In our profession, it’s common to work on an unfamiliar codebase. It happens every time one joins a new project or even needs to work on a previously untouched part in big ones. This occurrence is not limited to a developer having to fix a bug; it can be a solution architect having to design a new feature or an OpenSource contributor working on a GitHub issue in their free time. Hence, I want to describe how I approach the situation so it can benefit others.
An example issue
To illustrate my point, I’ll use a common GitHub issue requesting a new feature on an Open Source project.
While working for Hazelcast, I regularly scanned the so-called "good first issues" to work on at hackathons. I never could run such a hackathon, but that is beside the point. My idea was to help people interested in contributing to Open Source start getting familiar with the code base.
At the time, I found this interesting issue:
Add support for getQuiet operation http://ehcache.org/apidocs/net/sf/ehcache/Cache.html#getQuiet(java.lang.Object)?
The idea is to be able to get an entry without touching it, meaning that it will not update the last accessed time stamp.

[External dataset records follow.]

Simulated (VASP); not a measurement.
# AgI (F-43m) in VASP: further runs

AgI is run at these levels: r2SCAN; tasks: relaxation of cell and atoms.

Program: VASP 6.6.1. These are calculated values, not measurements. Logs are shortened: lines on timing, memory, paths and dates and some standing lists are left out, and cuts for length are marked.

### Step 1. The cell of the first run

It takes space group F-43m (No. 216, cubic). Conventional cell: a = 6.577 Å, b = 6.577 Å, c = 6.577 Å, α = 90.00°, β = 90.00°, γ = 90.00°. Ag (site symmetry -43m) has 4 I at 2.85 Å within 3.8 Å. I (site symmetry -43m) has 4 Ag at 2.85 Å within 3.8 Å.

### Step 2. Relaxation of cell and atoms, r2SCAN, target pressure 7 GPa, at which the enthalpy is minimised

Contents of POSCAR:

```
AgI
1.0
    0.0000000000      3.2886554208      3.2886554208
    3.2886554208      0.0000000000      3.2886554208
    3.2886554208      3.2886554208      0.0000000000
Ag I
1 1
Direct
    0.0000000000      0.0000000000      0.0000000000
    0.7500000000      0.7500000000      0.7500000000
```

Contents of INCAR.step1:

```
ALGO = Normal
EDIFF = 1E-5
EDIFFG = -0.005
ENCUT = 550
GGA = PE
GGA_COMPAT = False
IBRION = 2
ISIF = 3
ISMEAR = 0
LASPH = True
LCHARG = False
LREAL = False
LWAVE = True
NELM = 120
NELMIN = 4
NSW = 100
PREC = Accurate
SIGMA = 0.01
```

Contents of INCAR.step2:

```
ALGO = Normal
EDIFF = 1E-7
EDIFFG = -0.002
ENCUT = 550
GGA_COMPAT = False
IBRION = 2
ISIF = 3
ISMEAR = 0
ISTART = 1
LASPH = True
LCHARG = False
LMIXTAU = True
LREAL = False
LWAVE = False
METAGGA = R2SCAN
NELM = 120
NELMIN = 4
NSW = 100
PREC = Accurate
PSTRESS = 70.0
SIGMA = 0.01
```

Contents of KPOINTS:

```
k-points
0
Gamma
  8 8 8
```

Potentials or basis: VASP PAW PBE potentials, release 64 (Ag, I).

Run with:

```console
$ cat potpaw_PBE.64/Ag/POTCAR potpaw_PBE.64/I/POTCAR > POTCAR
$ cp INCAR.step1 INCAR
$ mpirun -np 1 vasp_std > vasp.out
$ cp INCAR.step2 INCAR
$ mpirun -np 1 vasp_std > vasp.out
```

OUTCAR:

The use case behind it is to be able to monitor existence of a key without changing the eviction of that key.
As an OpenSource contributor, how would I approach the work?
Diagramming is key
Documentation is the first step to embark on a new project. On a regular project, the documentation will probably be missing, incomplete, or partly (if not entirely) misleading; at a hackathon, time may be too short to read it in detail.
Successful Open Source projects do have good documentation in general. However, documentation is mainly oriented toward users, rarely toward developers. Even when it’s the case, the chances that the documentation addresses the issue are low.
For this reason, my entry point is to draw a diagram. Not that while some tools can reverse engineer code and draw diagrams automatically, I don’t use them on purpose. Manually drawing a diagram has many benefits over an automatically-generated one:
- It focuses on areas of the code relevant to the issue at hand
- It forces the drawer to read and understand the code, which is the only source of truth
- It builds our mental model of the code
- It documents our findings to be accessible later on. However, note that the documentation value decreases with time as the underlying code evolves and both part ways.
Let’s create a diagram for the code for the issue. First, we shall clone the repo locally to open it in our favorite IDE; the only required feature is that when one clicks on a method call, one is directed to the method.
For the diagram itself, call me old-fashioned, but I still favor UML sequence diagrams for two reasons:
- I’ve some experience with them
- Semantics are not ad-hoc, but shared among people who know UML, up to a point
Without further ado, here it is:
Having drawn the diagram, we can locate pretty quickly where the issue is:
public abstract class AbstractCacheRecordStore<R extends CacheRecord, CRM extends SampleableCacheRecordMap<Data, R>>
implements ICacheRecordStore, EvictionListener<Data, R> {
protected long onRecordAccess(Data key, R record, ExpiryPolicy expiryPolicy, long now) {
record.setAccessTime(now); (1)
record.incrementAccessHit();
return updateAccessDuration(key, record, expiryPolicy, now);
}
//...
}
1 | The DefaultRecordStore reads the Record , which triggers the update of the last access time. |
Fixing the issue is outside of the scope of this post. It involves talking to people more familiar with the overall design to develop the best solution. A good approach in a hackathon is first to offer at least two alternatives and document their respective trade-offs.
For the tooling, plenty of alternatives are available. My preferences go to PlantUML:
- It offers a web app and a Docker container
- It generates SVG or PNG images
- It’s skinnable
- It’s Open Source and free
- It’s maintained regularly
Conclusion
Understanding an existing codebase is a crucial skill regardless of one’s exact technical role. Creating a diagram goes a long way toward this goal, with the additional benefit of documentation. I like UML diagrams because I’m familiar with them, and they offer shared semantics.
Hence, if you want to understand a codebase better, you need more than just to read its code; you need to draw diagrams.